His style of singing, as well as the timbre of his voice, closely resembling that of Bing Crosby, earned him recording dates with some of the top studio and dance bands of the era, most notably those of Victor Young, Abe Lyman, and Isham Jones, as well a number of dates as vocalist for a number of generic dance records for ARC (on Melotone, Banner, Oriole, Romeo, and Perfect).
With the exposure of Lattimore to the public through radio broadcasts (with Don Redman), recordings and an appearance in a Vitaphone short subject film (with Redman), it seemed a foregone conclusion that he was headed for stardom. This was not to be.
Lattimore's behavior became unreliable and erratic in the mid-1930s, and he made his last recordings with Redman in 1936. After service in World War II, he dropped out of the music scene. On November 11, 1949, he appeared at Carnegie Hall in what was billed as a comeback, produced by Don Redman.[2]

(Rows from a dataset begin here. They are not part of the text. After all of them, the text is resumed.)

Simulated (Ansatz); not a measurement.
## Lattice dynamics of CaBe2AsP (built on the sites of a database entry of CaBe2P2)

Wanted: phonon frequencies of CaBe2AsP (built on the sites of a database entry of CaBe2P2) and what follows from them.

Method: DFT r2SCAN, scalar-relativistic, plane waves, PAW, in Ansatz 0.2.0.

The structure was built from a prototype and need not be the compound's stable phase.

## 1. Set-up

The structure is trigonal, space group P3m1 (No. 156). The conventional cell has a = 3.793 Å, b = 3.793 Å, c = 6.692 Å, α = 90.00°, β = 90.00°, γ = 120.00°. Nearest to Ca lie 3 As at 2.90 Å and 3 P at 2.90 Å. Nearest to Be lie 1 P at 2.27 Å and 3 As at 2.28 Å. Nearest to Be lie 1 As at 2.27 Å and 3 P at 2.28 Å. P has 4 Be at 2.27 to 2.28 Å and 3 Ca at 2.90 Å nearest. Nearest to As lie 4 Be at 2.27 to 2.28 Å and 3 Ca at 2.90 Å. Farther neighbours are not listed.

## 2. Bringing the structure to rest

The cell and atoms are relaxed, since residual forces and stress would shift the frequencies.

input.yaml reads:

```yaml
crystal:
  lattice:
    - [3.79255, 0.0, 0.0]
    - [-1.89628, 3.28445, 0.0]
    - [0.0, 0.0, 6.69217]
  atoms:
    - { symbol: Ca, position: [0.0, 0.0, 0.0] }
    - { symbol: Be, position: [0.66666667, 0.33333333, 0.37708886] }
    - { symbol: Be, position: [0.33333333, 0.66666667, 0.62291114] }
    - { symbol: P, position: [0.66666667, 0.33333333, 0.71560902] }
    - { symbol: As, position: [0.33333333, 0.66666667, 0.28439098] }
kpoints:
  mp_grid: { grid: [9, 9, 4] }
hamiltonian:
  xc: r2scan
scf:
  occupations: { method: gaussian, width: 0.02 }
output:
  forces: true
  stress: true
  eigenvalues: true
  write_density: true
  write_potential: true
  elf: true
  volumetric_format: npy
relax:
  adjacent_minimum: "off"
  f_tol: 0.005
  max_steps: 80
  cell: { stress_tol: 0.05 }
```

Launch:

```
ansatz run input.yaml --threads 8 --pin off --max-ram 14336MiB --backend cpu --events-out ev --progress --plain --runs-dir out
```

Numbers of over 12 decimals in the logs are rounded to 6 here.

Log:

Although the name Lattimore is now looked upon as a footnote in American popular music, he was pioneering African-American singer who established a style and role later filled by such musical luminaries as Billy Eckstine and Nat King Cole.[3]
The 1933 Vitaphone short, Don Redman and his Orchestra, is included on the Warner Brothers DVD of Dames, where he sings a rendition of Harold Arlen's "Ill Wind", which the Redman band never recorded.